According to Schopenhauer’s statement, we have two kinds of deception (Trug) here. Если друг оказался в Trug, we have to figure out what has brought him or her there. If it were the understanding (Verstand), hardly any talk or text would bring them back to reality, в какие бы метафизические горы and “enterprises of great pitch and moment” мы бы ego ни тянули. If it were the reason (Vernunft), a powerful argument would probably suffice to save the day.

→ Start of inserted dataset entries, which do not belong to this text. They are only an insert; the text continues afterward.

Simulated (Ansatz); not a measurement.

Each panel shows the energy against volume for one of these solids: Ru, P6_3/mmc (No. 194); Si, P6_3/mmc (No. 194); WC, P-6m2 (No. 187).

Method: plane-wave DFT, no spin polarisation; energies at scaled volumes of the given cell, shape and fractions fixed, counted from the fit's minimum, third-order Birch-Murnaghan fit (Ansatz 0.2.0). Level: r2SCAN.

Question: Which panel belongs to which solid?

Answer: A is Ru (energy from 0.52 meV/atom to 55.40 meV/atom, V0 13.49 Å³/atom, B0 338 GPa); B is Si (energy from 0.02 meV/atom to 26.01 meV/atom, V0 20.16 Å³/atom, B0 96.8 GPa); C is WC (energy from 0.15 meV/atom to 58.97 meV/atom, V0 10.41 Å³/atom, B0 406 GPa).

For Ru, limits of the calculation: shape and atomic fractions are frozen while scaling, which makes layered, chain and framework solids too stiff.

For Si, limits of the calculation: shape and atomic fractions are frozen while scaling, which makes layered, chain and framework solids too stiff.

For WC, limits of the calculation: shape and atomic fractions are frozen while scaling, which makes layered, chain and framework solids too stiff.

When it comes down to the understanding, we’re largely left to ourselves. It’s the deception that occurs through perception, like taking a dumb bush for a maniac in the dark. This is quite different from the deception manifested through language, like gaslighting somebody to believe that hearts or clubs are a trump in the game, while in Wahrheit, it’s diamonds or spades. In certain, exceptional cases, it’s plausible to use a powerful argument to convince the hopeless understanding, which throughout thousands of years has been falling all the way down to the rabbit hole, that the sun is bigger than “the width of a human foot” and our “pale blue dot” is revolving around it rather than vice versa. But as a rule, der Wille zur Wahrheit in homo sapiens would remain and perhaps must remain a subject and Werkzeug of der Wille zur Tauschung.
3.
Whoever has been deceived by the grand style and later found the courage to admit it to himself—also admitting that he is not invincible and even a brief moment of indulgence or complacency might prompt new deceptions—learns thereby something that is impossible to communicate through language. Yet an attempt to communicate it is what drives one to gain more and more power over the language even though one might be fully conscious of the fact that ultimately it leads nowhere. It’s easier to deceive someone than to convince her that she’s been deceived and keeps deceiving herself and others and there is no way out. “Either—or” in our days means the following. Either we’re mastering the art of deception and intentionally building die Ubersprache, or we shut up, convert to Buddhism or something, refuse to engage in any discourse and silently observe how somebody else practices the art of deception. The belief that the second path is noble or truthful or in any way superior to the first is as naive as the belief in our language’s innocence or its acquisition of power in a “fit of absent-mindedness.” Language is the medium of power. Deceive or be deceived, or get out of the way! What about the old trick so gracefully used by the writers of all types of fiction? Does “I’m a liar who can’t help himself; don’t believe anything I say!” constitute the golden mean? Nah, it’s just a more sophisticated method of Selbst-Betr;g—the sophistry of the first rank—and hence it’s even more radical, risky and dangerous. Everyone who lies openly and reframes the art of deception as the art of the deal might enjoy a momentary triumph, but as Greek, Latin, French, German and a handful of other languages know, it comes at a great, great cost.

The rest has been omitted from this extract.